Friends of Mandahl sue to block development

Friends of Mandahl sue to block development


The Friends of Mandahl Bay have sued Gov. John deJongh Jr. over the 99-year lease agreement he entered into with developers to build two hotels and a marina in Mandahl Bay.

The civil lawsuit, filed in V.I. Superior Court last week, asks for the court to take action to stop the proposed development because deJongh violated the public's trust by signing the lease.

The lawsuit says the area is the only undeveloped wetland left on St. Thomas, and should be protected as an ecological resource for the people and wildlife of the Virgin Islands.

The Friends of Mandahl are a nonprofit community group advocating for the preservation of Mandahl Bay. Other plaintiffs in the case are Mandahl residents Anna and Alcedo Francis, Paul and Brenda Walwyn and Camp Umoja.

All of the plaintiffs say they will face harm if the area is developed. The proposed development would bring noise, traffic, pollution, block the view from their properties, and limit their enjoyment and access to the Mandahl beach and salt pond, which is also used by the camp for environmental education programs for youth.

The lawsuit states that the governor's actions are illegal based on the public trust doctrine, which is an ancient concept that sovereign governments must protect the interests of the people.

"Submerged lands are impressed with a trust for the benefit of the public, and the sovereign's use and disposition of those lands must be consistent with that trust," the complaint states.

"Moreover, the public trust doctrine imposes an affirmative obligation on governmental entities to protect the people's common heritage regarding streams, lakes, marshlands and tidelands," it says.

The lawsuit takes issue with the fact that there was no public input or involvement in the lease process.

It also notes that the salt pond is home to protected species like the brown pelican and certain corals.

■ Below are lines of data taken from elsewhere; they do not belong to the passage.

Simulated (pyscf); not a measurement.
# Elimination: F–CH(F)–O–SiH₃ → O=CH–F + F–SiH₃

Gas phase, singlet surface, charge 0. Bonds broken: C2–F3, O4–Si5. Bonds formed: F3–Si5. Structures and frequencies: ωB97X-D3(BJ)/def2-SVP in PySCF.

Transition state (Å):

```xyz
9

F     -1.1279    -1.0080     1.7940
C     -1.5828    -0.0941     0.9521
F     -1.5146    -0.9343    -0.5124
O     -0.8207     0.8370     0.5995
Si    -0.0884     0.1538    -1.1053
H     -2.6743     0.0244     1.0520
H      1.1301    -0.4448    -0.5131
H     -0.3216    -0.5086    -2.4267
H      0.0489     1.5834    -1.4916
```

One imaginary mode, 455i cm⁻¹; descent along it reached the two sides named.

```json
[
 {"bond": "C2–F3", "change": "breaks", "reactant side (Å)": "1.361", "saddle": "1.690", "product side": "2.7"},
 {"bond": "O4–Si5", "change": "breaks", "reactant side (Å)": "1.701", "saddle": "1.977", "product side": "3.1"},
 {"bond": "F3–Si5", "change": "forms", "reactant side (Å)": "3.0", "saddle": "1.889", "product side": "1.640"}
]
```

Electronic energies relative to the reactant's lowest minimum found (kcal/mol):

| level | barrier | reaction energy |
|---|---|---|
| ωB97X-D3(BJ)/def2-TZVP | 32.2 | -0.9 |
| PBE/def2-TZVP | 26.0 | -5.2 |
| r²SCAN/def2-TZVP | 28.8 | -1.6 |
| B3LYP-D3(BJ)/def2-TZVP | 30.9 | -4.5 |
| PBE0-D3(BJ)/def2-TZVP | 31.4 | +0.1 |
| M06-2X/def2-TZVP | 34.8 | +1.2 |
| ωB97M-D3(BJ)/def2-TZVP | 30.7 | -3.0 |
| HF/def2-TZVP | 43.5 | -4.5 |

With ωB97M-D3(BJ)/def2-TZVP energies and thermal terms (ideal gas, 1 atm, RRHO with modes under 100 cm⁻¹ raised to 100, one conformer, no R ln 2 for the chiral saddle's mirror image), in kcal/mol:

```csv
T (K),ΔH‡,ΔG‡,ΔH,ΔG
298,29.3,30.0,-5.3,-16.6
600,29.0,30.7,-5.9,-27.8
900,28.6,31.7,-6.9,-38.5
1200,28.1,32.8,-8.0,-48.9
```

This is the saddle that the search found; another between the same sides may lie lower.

"The development contemplated by the Development Agreement and Lease referred to above will have major and detrimental consequences for the environment and for the people of the Virgin Islands, particularly with respect to Parcel 33 and the Mandahl Salt Pond. Specifically, and without limiting the generality of the harms suffered, the development will result in loss of habitat for protected species of land and water creatures, destruction of mangroves, which provide a vital part of the ecology of the area and filter runoff from the land, thereby increasing pollution of offshore waters, loss of sea grass, noise and air pollution, increase turbidity of the water, and decreased quality of the water," the complaint states.

The plaintiffs are asking the court for preliminary and permanent injunctive relief that would stop the government from allowing the Port of Mandahl project to continue.

The project

The latest version of the Mandahl project will include a 300-room Hyatt Regency Hotel and a second 200-room, 3-star hotel with an on-site 50,000 square-foot conference center.

The first phase is supposed to take two years to construct, from 2016 to 2017, and will include:

- A 300-room Hyatt Regency Hotel with three on-site restaurants, a full-service spa and fitness center; 17,000 square-feet of meeting and conference space; multi-level interconnected pools and a lazy river.

- A new marina with 50 slips located in the current salt pond area.

- Utility center.

- New main entrance and refurbished road system.

- A 50,000 square-foot commercial center.

- The construction of 21 vacation club timeshare units and 46 estate lots for homes.

The second phase also is expected to take two years to construct, from 2018 to 2019, with 2020 being the first year of operation for the latter-built facilities. It will include the construction of:

- 200-room conference center hotel.

- 67 marina town houses and cluster housing

- 43 estate lots

- 158 timeshare units

- 40,000 square-feet of marina commercial space

- 50 down island cluster housing units

- 32 golf villas

- 50 golf cluster housing units

- Tennis pavilion

- Guest center

The developers

Transcontinental Realty Investors is the developer for the project, and wants to begin the $487 million "Port of Mandahl" project in 2016, though operations at the resort would not begin until 2018, according Mandahl Bay Holdings President Karl Blaha.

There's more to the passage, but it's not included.